Sunday, March 30, 2008

Minimize Stored Procedure Calls and Improve Performance with EF Extensions

Colin Meek's "Multiple Result Sets" topic of his ADO.Entity Framework: Stored Procedure Customization post of March 26, 2008 provides sample code for obtaining a Category entity and its Category.Products EntitySet from an object store based on the Northwind sample database.

Substituting the Entity Framework (EF) Extension's EntitySet objects for the ObjectResult type and taking advantage of Materializers and stored procedures (sprocs) that return multiple result sets greatly reduce the number of sproc calls and execution time for moderate-size object graphs.
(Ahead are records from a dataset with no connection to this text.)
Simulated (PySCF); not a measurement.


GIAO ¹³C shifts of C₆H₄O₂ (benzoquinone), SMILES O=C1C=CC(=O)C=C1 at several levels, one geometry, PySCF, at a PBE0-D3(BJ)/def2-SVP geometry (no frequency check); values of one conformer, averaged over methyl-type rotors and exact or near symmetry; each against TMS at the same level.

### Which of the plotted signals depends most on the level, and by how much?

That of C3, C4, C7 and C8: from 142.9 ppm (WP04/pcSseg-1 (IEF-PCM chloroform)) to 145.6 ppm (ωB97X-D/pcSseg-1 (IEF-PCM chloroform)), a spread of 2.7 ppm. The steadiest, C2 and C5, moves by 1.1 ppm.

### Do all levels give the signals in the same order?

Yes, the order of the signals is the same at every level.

Updated 5/31/2008: Table comparing execution times for local and remote SQL Server 2005 instances added.

Background

My Testing Stored Procedure Replacements for Entity SQL Statements post of March 28, 2008 makes 161 stored procedure (sproc) calls to populate 80 Product entities with simple type values plus Category and Supplier EntityReferences. Category and Supplier entities don't have their Products EntitySets populated, which would require another 37 calls for a total of 198 calls. Here's the sequence:

  1. 1 call to GetAllProducts populates the Products EntitySet (80 entities)
  2. 80 calls to GetCategoryForProductById to populate the Product.Category EntityReferences
  3. 80 calls to GetSupplierForProductById to populate the Product.Supplier EntityReferences
  4. 8 calls to GetProductsByCategoryId to populate the Category.Products EntitySet
  5. 29 calls to GetProductsBySupplierId to populate the Supplier.Products EntitySet

A major difference between LINQ to SQL and Entity Framework's entity mapping is that LINQ to SQL entities expose foreign key values, such as Product.CategoryID and Product.SupplierID, but EF hides them because they are a relational artifact. If these values were visible, it would be possible to reduce the number of calls to the total number of objects (80 + 8 + 37 = 117) and use client-side code to cache the objects and then construct and attach the EntitySets and EntityReferences for Associations.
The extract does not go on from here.